Every vote counts.
It’s what we told our friends, neighbors, and anyone who would listen throughout the 2020 election season, encouraging them to cast a ballot in order to secure a better future.
The race for the White House might be over, but there are state and local elections every year that touch our lives. Every vote still counts and it’s up to us to make sure that we ensure every citizen has access to the ballot box.
Building our democracy back better is not just on Congress or President Biden; our state government plays a critical role in managing our elections and voter access. Unfortunately, there are still far too many racist barriers to voting across the country, including here in New York State.
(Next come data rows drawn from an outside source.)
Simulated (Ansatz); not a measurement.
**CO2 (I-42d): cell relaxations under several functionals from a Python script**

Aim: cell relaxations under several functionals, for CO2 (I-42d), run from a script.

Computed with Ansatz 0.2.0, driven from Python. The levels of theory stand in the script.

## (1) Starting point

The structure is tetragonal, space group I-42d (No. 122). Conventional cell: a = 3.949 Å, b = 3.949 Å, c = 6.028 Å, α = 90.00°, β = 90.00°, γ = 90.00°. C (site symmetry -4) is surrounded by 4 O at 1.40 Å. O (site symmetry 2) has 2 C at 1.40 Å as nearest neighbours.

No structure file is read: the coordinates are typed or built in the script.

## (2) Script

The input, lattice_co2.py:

That’s why we are members of the Let NY Vote coalition alongside Common Cause NY, the Brennan Center for Justice, Citizen Action NY, Demos, NYCLU, VOCAL-NY, and others to fight for democracy reform and voting rights in New York State — and this year, we’re working to permanently re-enfranchise the formerly incarcerated.
We have our work cut out for us in the Empire State. Although New York leans blue, we still have one of the lowest voter participation rates in the country, and there are still long lines and other unacceptable barriers to the ballot box for far too many New Yorkers.
For the past two years, the Stand Up America community has advocated for voting rights and campaign finance reforms in New York State. We were one of the loudest grassroots voices calling for passage of automatic voter registration, lower contribution limits, and a small-dollar donor matching program — all of which we won!
In 2021, our priorities in New York include:
- finally passing no-excuse absentee voting and same-day voter registration in New York,
- reforming the Board of Elections,
- modernizing our state’s absentee voting rules,
- passing a John R. Lewis Voting Rights Act for New York State, and
- permanently, automatically restoring voting rights to New York citizens returning home from periods of incarceration.
These reforms are vital to avoiding long lines at polling places, reducing voter confusion, eliminating unnecessary barriers to registration, and ensuring everyone has an equal opportunity to cast their ballot.
Our first fight of 2021: permanently and automatically restoring voting rights to New York citizens returning home from periods of incarceration.
Permanently restoring voting rights for 43,000 New Yorkers
Laws disenfranchising people with past convictions can be traced back to the Jim Crow era and were designed to deny voting rights to Black men. Today, these same laws continue to have a disproportionate effect on people of color. Make no mistake: Denying those formerly incarcerated the right to vote is racist voter suppression.
As it stands, the voting rights of nearly 43,000 formerly incarcerated New Yorkers — nearly three-fourths of whom are Black or Latinx — aren’t automatically restored under law, even though they’ve completed their prison sentences. They’ve returned home to raise families, go to work, and pay taxes in New York State but are still dependent on approval from Albany to exercise their right to vote. That means their voting rights could be taken away with the stroke of a pen by a future governor.
Outdated, racist voter suppression laws have no place in New York. We can’t have an elected government that represents all of us when tens of thousands of New Yorkers remain excluded from our elections.